Mormon church excommunicates top leader; first such ouster in nearly 3 decades...
For the first time in nearly 30 years, the Mormon church has excommunicated one of its top leaders.
On Tuesday morning, James J. Hamula was released from his position in the First Quorum of the Seventy of The Church of Jesus Christ of Latter-day Saints after disciplinary action.
LDS Church spokesman Eric Hawkins provided no details about the removal. But the church did confirm Hamula was no longer a member of the church and that his ouster was not for apostasy or disillusionment.
In cases involving members of Mormonism’s presiding quorums — rare as they are — the faith’s governing First Presidency and Quorum of the Twelve Apostles form a disciplinary council to consider such actions.
Hamula, 59, who could not be reached Tuesday for comment, was born in Long Beach, Calif., and served in many positions with the Utah-based church — including as a full-time missionary in the Germany Munich Mission, bishop, stake president (overseeing a number of LDS congregations), mission president and Area Seventy.
He became one of the church’s general authorities in April 2008. These full-time leaders — from the faith’s prophet at the top to its apostles and dozen of members of the First and Second Quorums of the Seventy and Presiding Bishopric — leave behind their careers and work only for the church. They receive a living allowance that the church says is the same across the board.

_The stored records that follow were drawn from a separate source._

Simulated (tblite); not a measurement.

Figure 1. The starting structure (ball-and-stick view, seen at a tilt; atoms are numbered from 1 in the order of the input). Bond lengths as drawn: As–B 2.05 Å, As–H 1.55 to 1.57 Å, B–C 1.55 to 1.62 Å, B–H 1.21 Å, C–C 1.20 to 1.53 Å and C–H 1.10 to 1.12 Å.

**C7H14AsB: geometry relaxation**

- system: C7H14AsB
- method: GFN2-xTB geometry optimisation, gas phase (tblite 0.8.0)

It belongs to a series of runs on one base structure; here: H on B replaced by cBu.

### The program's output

From 2009 to 2014, Hamula was a member of the Pacific Area Presidency, headquartered in Auckland, New Zealand, according to his LDS biography. Upon his return to church headquarters in Salt Lake City, Hamula served as assistant executive director of the Church History Department from 2014 to 2016. Before his removal, he was serving as executive director of the Correlation Department.
According to a biography on the LDS Church’s website, Hamula earned a bachelor’s degree in 1981 in political science and philosophy from church-owned Brigham Young University in Provo, where he graduated magna cum laude. Four years later, he received a master’s in political philosophy and a law degree from BYU.
He worked as an attorney until his assignment to full-time church service, the bio states.